Warning Signs From Capilano
The following text is a faithful and precise transcription of the original text and includes errors in spelling, grammar or punctuation present in the original.
Already, we have had some direct results of the timber cutting in Capilano. Soon after the operations commenced we had destructive freshets in the Spring which affected the people of the North Shore more than it did Vancouver City. I refer to Capilano Bridge which was damaged and closed for a long time until it was ascertained who should repair it. The Government which leased the Capilano area was primarily responsible and the logging company was an accessory; therefore, the Government should have rebuilt the bridge, and charged the cost to the logging company. This would have been equitable to all concerned, and it would make logging companies careful in future to lease only those areas where there was little likelihood of doing damage to adjacent communities.

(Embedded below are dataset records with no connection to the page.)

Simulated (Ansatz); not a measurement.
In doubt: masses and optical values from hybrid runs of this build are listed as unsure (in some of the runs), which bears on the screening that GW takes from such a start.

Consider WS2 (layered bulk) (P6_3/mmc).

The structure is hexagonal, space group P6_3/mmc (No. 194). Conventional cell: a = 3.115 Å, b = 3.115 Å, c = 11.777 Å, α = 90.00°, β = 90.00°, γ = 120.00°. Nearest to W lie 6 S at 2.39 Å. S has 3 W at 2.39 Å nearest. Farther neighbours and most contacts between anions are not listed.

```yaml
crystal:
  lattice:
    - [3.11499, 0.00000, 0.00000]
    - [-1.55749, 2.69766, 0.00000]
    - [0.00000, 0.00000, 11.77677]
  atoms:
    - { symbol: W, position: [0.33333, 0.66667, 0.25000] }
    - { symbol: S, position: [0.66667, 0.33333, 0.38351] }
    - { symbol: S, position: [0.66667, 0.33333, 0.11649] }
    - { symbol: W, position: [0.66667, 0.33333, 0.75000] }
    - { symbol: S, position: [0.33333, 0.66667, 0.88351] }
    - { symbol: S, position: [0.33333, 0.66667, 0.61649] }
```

Another warning directly affecting Vancouver occurred recently when similar flooding of the Capilano damaged the road to the intake and jeopardized our water supply by breaking some of the main water pipes, necessitating expensive repair work which I presume was paid for by taxing Vancouver citizens. But, here again, the end is not yet. Even if logging operations on Capilano ceased tomorrow, we shall continue for many years to be affected by the denudation which has already taken place in the valley, and once can safely prophesy more serious damage within the next few years. Providence has dealt kindly so far in giving us gentle warnings, but when we get a heavy snowfall such as we had in the Spring of 1912, a prolonged cold Spring, followed by a sudden warm Summer, we shall gain some real experience of the results of deforestation. Looking in to the future I can see snow-slides and floods bringing trees and stumps into the river causing log jams, and damming the river, the dam breaking and the rushing torrent tearing up more soil, boulders, roots and all kinds of debris. I hope that our Capilano water works will survive the onslaught. Another jam farther down the river will carry off the Capilano bridges, road and railway; for a short time we will have a solution of this part of the P. G. E. We had a similar illustration at Coquitlam a few years ago, but comparatively few people connected that catastrophe with the logging operations farther inland.
We know that so many of the forests of the United States have been ruthlessly devastated by greedy, grasping lumbermen – one United States Forestry publication calls them “Thievish lumbermen” – and that much of the despoilation in this Province is done with American Capital, it looks as if they had done all the plundering they could on the other side of the line, and crossed over here to continue their operations, relying on the ignorance and lack of experience of the Canadian people.
Some may think that “greedy, grasping, thievish, and plundering” are extravagant words to apply to the logging firms; but, when we consider that the present generation is permitting a comparatively few individuals – mostly outsiders – to steal the heritage of future generations, the language is really very moderate, and when one has seen the reckless way some firms complete the devastation of the country, such language is far from adequate.